Finally, the sixth characteristic, at proposed Sec. 1112.11(c)(6),
would list situations in which government control of a laboratory is
evident via the authority the government has over the laboratory. We
propose that if a government can determine, establish, alter, or
otherwise affect the laboratory's testing outcomes, its budget or
financial decisions, its organizational structure or continued
existence, or whether the laboratory may accept particular offers of
work, then the laboratory would be considered governmental.
2. Proposed Sec. 1112.13--How does a third party conformity assessment
body apply for CPSC acceptance?
Proposed Sec. 1112.13 would describe how a third party conformity
assessment body may apply for CPSC acceptance of its accreditation. We
propose to use the authority granted in section 14(a)(3)(C) of the CPSA
to designate signatories to the ILAC-MRA to accredit laboratories to
ISO/IEC 17025:2005. For a laboratory to be able to conduct tests under
section 14 of the CPSA, however, the CPSC must affirmatively accept
that laboratory's accreditation.
Proposed Sec. 1112.13(a) would relate the initial baseline
requirements applicable to all laboratory applicants. The proposed
baseline requirements are substantially similar to the baseline
requirements in the notices of requirements, although the application
form (CPSC Form 223) would be revised to correspond with other changes
in the proposed rule. The first baseline requirement would be a
completed application, CPSC Form 223. On a revised CPSC Form 223, the
laboratory would attest to certain facts and characteristics concerning
its business, which would determine whether the applicant is
independent, firewalled, or governmental. If the laboratory is
considered firewalled or governmental, the online CPSC Form 223 will
prompt the laboratory to submit the requisite additional documentation.
On a revised CPSC Form 223, the laboratory also would attest that it
has read, understood, and agrees to the regulations in this part.
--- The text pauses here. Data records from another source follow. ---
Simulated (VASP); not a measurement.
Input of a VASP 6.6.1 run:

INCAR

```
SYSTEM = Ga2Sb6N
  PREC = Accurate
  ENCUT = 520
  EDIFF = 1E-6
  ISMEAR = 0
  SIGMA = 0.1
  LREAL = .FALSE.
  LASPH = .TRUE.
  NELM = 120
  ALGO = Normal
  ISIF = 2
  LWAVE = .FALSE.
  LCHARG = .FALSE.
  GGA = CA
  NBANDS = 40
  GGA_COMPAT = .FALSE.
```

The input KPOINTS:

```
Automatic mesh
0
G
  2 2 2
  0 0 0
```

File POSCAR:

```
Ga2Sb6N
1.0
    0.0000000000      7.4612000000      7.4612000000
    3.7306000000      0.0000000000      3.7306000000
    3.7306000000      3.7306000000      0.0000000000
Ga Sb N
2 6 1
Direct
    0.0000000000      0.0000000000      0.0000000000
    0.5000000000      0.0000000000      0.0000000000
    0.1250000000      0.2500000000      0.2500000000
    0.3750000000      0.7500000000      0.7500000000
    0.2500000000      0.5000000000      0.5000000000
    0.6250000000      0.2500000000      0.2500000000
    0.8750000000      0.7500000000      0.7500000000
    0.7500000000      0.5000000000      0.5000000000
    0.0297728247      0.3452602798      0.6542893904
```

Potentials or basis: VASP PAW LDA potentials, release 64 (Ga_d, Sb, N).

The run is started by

Proposed Sec. 1112.13(a) also would require that the laboratory update
its CPSC Form 223 whenever any information previously supplied on the
form changes.
The second baseline criteria would be an accreditation certificate.
Each laboratory would be required to be accredited to ISO/IEC Standard
17025:2005, ``General requirements for the competence of testing and
calibration laboratories.'' Because we are proposing to require
compliance with a standard that is already published, we must
incorporate that standard by reference into these regulations. The
proposed rule would note that the Director of the Federal Register
approved the incorporation by reference of ISO/IEC 17025:2005 in
accordance with 5 U.S.C. 552(a) and 1 CFR part 51. It would note that
readers may obtain a copy of ISO/IEC 17025:2005 from the International
Organization for Standardization (ISO), 1, ch. de la Voie-Creuse, Case
postale 56, CH-1211 Geneva 20, Switzerland; Telephone +41 22 749 01 11,
Fax +41 22 733 34 30; https://www.iso.org/iso/catalogue_detail.htm?csnumber=39883. Readers may also inspect a copy at the
Office of the Secretary, U.S. Consumer Product Safety Commission, Room
820, 4330 East West Highway, Bethesda, MD 20814, telephone 301-504-
7923, or at the National Archives and Records Administration (NARA).
For information on the availability of this material at NARA, call 202-
741- 6030, or go to: https://www.archives.gov/federal_register/code_of_federal_regulations/ibr_locations.html.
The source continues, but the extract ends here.